Pyspark append executor environment variable

2019-01-19 07:22发布

问题:

Is it possible to append a value to the PYTHONPATH of a worker in spark?

I know it is possible to go to each worker node, configure spark-env.sh file and do it, but I want a more flexible approach

I am trying to use setExecutorEnv method, but with no success

conf = SparkConf().setMaster("spark://192.168.10.11:7077")\
              .setAppName(''myname')\
              .set("spark.cassandra.connection.host", "192.168.10.11") /
              .setExecutorEnv('PYTHONPATH', '$PYTHONPATH:/custom_dir_that_I_want_to_append/')

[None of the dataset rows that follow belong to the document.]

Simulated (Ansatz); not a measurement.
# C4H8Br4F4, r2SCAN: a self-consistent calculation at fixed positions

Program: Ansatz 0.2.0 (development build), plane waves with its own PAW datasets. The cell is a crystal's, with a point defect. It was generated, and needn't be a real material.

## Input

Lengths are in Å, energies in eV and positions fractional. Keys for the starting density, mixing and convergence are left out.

It creates a pythonpath env.variable on each executor, force it to be lower_case, and does not interprets $PYTHONPATH command to append the value.

I end up with two different env.variables,

pythonpath  :  $PYTHONPATH:/custom_dir_that_I_want_to_append
PYTHONPATH  :  /old/path/to_python

The first one is dynamically created and the second one already existed before.

Does anyone know how to do it?

回答1:

I figured out myself...

The problem is not with spark, but in ConfigParser

Based on this answer, I fixed the ConfigParser to always preserve case.

After this, I found out that the default spark behavior is to append the values to existing worker env.variables, if there is a env.variable with the same name.

So, it is not necessary to mention $PYTHONPATH within dollar sign.

.setExecutorEnv('PYTHONPATH', '/custom_dir_that_I_want_to_append/')